The core logic is in the UpdateDashboard routine. This routine updates two indicators on the dashboard, one from indicators 0 to 6, and one from indicators 7 to 11. It cycles through each group of indicators with each subsequent call, so if it updates indicators 2 and 8 in one call, then it will update indicators 3 and 9 on the next call. The current indicator from the first group is stored in the indicator0To6 variable, while the current indicator from the second group is stored in the indicator7To11 variable ("current" in this context meaning "last updated").

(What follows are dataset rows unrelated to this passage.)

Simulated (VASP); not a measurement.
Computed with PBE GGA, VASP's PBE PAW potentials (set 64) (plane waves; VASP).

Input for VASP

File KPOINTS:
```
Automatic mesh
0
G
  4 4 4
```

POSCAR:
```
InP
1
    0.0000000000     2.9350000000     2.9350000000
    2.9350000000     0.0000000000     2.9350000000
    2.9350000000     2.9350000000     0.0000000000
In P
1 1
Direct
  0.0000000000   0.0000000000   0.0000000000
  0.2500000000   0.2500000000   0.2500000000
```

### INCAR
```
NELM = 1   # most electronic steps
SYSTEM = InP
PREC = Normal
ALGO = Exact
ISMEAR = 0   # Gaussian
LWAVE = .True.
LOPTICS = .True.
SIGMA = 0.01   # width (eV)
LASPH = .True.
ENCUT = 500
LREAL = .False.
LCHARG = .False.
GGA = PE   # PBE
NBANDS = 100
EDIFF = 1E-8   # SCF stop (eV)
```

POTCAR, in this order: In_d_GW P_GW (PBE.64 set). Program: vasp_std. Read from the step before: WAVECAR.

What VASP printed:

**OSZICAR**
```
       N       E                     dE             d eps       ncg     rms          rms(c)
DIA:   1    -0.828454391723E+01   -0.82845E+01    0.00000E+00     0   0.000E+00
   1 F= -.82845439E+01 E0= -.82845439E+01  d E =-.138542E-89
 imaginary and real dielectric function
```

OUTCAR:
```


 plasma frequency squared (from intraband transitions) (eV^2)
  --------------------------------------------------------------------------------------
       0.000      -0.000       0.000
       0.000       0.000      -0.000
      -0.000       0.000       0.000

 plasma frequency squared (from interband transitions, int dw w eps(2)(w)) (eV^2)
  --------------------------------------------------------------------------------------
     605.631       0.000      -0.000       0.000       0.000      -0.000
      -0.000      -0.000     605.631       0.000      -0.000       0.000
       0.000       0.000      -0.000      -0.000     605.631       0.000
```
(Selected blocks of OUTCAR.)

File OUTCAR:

As we iterate round the main loop, we reach part 4 of UpdateFlightModel, which calls UpdateDashboard, and then calls the same routine's entry point UpdateDash7To11, which updates the next indicator from 7 to 11. So on each iteration around the main loop, we do the following:
- Update the next indicator from 0 to 6:
- 0 = Compass
- 1 = Airspeed indicator
- 2 = Altimeter (small "hour" hand)
- 3 = Altimeter (large "minute" hand)
- 4 = Vertical speed indicator
- 5 = Turn indicator
- 6 = Slip indicator
- Update the next two indicators from 7 to 11:
- 7 = Artificial horizon
- 8 = Joystick position display
- 9 = Rudder indicator
- 10 = Joystick position display
- 11 = Thrust indicator
You'll notice that the joystick position display appears twice, at positions 8 and 10, so it gets updated more often than any other indicator, on two out of every five iterations of the main loop. Meanwhile the other indicators in the second group do pretty well too, and are updated on one out of every five iterations. Meanwhile, the first group contains the less vital indicators, and they get updated on one out of every seven iterations.
Putting those in terms of percentages:
- The joystick position display is updated on 40% of iterations around the main loop.
- The artificial horizon, rudder and thrust indicators are updated on 20% of iterations.
- The rest are updated on 14.3% of iterations.
So this is the third way that Aviator makes sure that the important parts of the system run smoothly, by spending more time on the important indicators, and less time on those that can react more slowly.